I truly enjoyed this story for the thought-provoking way in which it wove around two things: primitive evolution of trickster tales and the relationship humans have with subservient animals as long as they do not have the ability to talk back or put their thoughts into words ... or even have thoughts. This story proposes that with the words came thoughts and memory; intelligence and cogitation came with the communication and that, as much as anything, undermined the relationship that the human-shaped animals had with their former masters. Earth went from being a planet with one dominant lifeform (based upon sapience) to a world with many.
The interesting thing that this story also did (by accident, rather than design) was inspire in me the observation that some science fiction and fantasy are very, very close to each other. In this case, all that would have been required would have been a few paragraphs giving a scientific reason for "The Change" and this would have been S-F. The fact that it did not makes it fantasy.
I like that and really appreciate this story for making me see the tale that way.
This certainly does not apply to all stories but "Evolution of Trickster Stories..." fits the model.

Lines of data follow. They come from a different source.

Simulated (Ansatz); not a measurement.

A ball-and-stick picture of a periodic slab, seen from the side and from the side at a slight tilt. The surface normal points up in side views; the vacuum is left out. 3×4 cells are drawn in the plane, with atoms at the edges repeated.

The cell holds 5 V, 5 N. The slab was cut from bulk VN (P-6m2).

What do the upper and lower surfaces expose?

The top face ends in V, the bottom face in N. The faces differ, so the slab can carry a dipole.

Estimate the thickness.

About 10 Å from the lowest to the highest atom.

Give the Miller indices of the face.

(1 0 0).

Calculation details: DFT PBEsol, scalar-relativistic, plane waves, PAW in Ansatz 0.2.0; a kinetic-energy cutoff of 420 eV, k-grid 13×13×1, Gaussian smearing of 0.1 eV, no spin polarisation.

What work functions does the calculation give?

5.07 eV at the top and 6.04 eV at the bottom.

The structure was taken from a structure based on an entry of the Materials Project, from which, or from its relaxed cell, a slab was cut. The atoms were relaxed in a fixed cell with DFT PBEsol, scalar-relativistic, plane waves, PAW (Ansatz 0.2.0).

My only critique would be that the friendship or mutual respect built between the narrator and Gold was of such a level that I felt her emotional response to his death was not genuine. All it would have taken would have been a few sentences showing the depths of her sorrow or, perhaps, that of the dogs to have their storyteller taken from them. Theirs was an emerging culture the center of which was very much based upon those stories. His death was, by contrast, dealt with in a very matter-of-fact way that seemed to run contrary to the rest of the story. That was the only jarring moment to me where the rest of the emotional and event-driven roller-coaster was much more poignant.
That said, this is one of my favorite PodCastles to date and I shall be listening to it again, very soon!